Harry’s Launches Flamingo Shaving Brand for Women



Since its launch in 2013, Harry’s—the men’s shaving start-up that disrupted the industry—has been contemplating a brand for women. And now it’s finally here: Flamingo.

Flamingo GM Allie Melnick said it’s been “one of our most requested items since we launched.”

Internal research uncovered key differences for the female-centric product: women mostly shave in the shower and need a razor handle that is secure to grip when wet. And because women tend to shave multiple body parts, Flamingo’s blade cartridges are equipped with extra lubrication and the handle is flexible. However, the quality of the blades and the manufacturing process are the same as for men’s products.

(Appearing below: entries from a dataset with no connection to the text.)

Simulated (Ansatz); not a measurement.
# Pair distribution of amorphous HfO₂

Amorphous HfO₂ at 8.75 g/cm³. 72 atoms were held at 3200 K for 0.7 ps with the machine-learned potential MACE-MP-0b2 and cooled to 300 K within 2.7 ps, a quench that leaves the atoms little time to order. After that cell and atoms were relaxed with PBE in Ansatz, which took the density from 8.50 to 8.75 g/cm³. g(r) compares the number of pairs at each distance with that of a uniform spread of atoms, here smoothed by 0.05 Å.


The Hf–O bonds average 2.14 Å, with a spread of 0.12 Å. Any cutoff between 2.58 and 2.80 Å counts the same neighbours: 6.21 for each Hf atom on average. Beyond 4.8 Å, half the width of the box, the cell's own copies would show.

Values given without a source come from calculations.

Melnick emphasized the impetus to change and normalize the conversation around shaving for women. “What we didn’t want to do is just slap something like pink coloring and call it a day,” she said. “I don’t feel like a goddess in a waterfall when I’m removing hair. It’s a real activity and it’s in part of my everyday routine.”

Flamingo is unique in the direct-to-consumer women’s shave space as it’s not a subscription service. The brand also sells hair-­removing wax strips, gels and lotions—all for women.

Jeff Raider, co-founder of Warby Parker and co-founder/co-CEO of Harry’s, plans to build a portfolio of brands, leveraging Harry’s playbook. “If we can build a bunch of new brands, then we can create a next-generation CPG company,” he said. “That company can touch millions more households.”

Flamingo is the first brand to launch from Harry’s Labs, a new innovation group that recently raised $112 million and is helmed by Melnick and Brittania Boey. Both have worked at Harry’s since the company launched in 2013.


“In creating Flamingo, we spent years speaking to hundreds of women to truly understand their needs and preferences in hair removal and designed every aspect of our product suite with those needs in mind,” Boey said.

Flamingo notes that it “embraces women’s natural bodies (bumps, dry skin, body hair, and all), dispelling the myth of ‘feminine perfection,’ creating a judgment-free space made for education and candid conversation, where nothing’s taboo.”

“We’ve never spoken at a conference and not had someone raise their hand and say, ‘When is Harry’s for women coming? What about us?’ ” continued Raider, who added that more than a million women have already purchased Harry’s blades.


Aware of the prevalent “pink tax” often imposed on female products, Flamingo’s prices are the same or in some cases even less than Harry’s products for men. Both brands’ razors start at $9, while Flamingo shave gel is $5, compared with $8 for Harry’s shave cream.

Harry’s Labs is exploring other categories ranging from cosmetics to cleaning supplies to pet care, said Raider, “There are a bunch of [consumer product] categories that feel a lot like shaving did before we launched Harry’s that are highly consolidated, where one or two brands dominate. They’re not bad brands—they’re just not modern ones. My ambition is to build businesses as big or bigger than Harry’s.”